Parade by Rachel Cusk
In Parade, Rachel Cusk takes a direct, disorienting look at the patriarchal dynamics hidden within traditional families and relationships
Rachel Cusk’s latest novel is filled with the direct, clean prose that readers returning to her work will find familiar. She writes with a clarity which feels unusual and initially disorienting; in Parade there are at least four artists named only ‘G’ and their associated network of characters never named. This elision leaves a slipstream into which the reader falls, relying on context and the elevated attention to characterisation Cusk employs to locate ourselves within the text.
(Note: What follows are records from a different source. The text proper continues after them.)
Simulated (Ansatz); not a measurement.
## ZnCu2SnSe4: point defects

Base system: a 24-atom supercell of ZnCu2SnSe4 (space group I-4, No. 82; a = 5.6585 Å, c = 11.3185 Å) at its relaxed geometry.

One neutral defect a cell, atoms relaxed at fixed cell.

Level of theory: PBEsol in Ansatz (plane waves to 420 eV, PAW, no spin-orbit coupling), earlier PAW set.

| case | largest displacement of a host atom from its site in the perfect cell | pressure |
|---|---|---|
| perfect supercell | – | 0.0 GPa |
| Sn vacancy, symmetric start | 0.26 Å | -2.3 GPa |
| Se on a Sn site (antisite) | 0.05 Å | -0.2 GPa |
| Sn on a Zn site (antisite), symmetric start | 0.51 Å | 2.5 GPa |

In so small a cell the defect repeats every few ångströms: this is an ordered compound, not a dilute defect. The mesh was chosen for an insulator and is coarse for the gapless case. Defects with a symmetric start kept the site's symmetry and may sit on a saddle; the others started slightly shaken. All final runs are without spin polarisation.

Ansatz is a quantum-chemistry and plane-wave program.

Confusing perhaps, and yet Cusk captures the visceral imagination succinctly. Grounded in the concrete world, she uses this clarity to traverse the interior landscapes of her characters, each picked to follow for a while as a glance might land on something and linger. Looking, or rather perception, is a core preoccupation of the novel, exploring as it does what constitutes the real and the reality of perception. It flicks back and forth between characters; a couple that rarely breaks from the unit of ‘we’ becomes ‘I’ during a moment of violence perpetrated against the woman, leaving us with the subjectivity of violence and expanding into all of the unseen violence of motherhood.
Perhaps all that is missing in this survey of nuclear family and romantic relationships is queerness, the only queer character a brother in the far distance. Cusk is critiquing the patriarchal dynamics hidden within the traditional family and so it follows there are no queers, yet their presence feels conspicuous and missed.